Lacrosse Leads Again
November 13, 2012
US Lacrosse is once again a voice of reason in the sometimes irrational world of amateur sports. Following up its Oct. 30, 2011 Position Statement cautioning against premature sports specialization (see March 6, 2012 blog), US Lacrosse issued on Oct. 18, 2012 the following statement on recruiting:
“US Lacrosse shares the concern of many lacrosse players, parents and coaches that the college recruiting process is not structured or timed in the best interests of high school student-athletes. A growing number of private clubs and recruiting events – which operate throughout the calendar year and whose motivation remains in question – have created a confusing landscape for young players, who are being encouraged to specialize in lacrosse.

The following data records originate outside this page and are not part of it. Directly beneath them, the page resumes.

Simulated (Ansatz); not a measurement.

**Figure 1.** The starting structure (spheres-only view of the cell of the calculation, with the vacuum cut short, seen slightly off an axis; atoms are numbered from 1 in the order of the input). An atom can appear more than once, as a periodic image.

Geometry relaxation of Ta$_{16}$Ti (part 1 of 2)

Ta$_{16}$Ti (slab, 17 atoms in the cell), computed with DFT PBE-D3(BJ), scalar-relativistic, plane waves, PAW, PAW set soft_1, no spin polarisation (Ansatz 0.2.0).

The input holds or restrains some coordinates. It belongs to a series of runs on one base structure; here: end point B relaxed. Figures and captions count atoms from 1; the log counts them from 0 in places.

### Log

“An increasing number of young student-athletes are choosing to forego a well-rounded high school experience based on unrealistic expectations and misperceptions about playing college lacrosse. Parents are being led to believe that college coaches are only looking at children who play year-round lacrosse for “elite” club programs and attend multiple, expensive recruiting events held during the summertime and the school year.
“Recruiting camps and tournaments for players as young as age 14, particularly those events that conflict with school or occur outside of the traditional lacrosse season, threaten the well-being of student-athletes with incidents of injury and burnout. This intense recruiting culture also has eroded the work-life balance of college coaches.
“US Lacrosse will continue to work with the Intercollegiate Men’s Lacrosse Coaches Association (IMLCA) and Intercollegiate Women’s Lacrosse Coaches Association (IWLCA) to provide the information, resources and leadership necessary to enable high school student-athletes and their parents to make the best decisions about their lacrosse experience.
“US lacrosse also encourages men’s and women’s collegiate lacrosse coaches to exert their considerable influence to lead reform of the NCAA recruiting calendar, limit the age at which student-athletes begin the recruiting process, and agree not to attend or participate in recruiting events that infringe on the academic calendar of student-athletes.”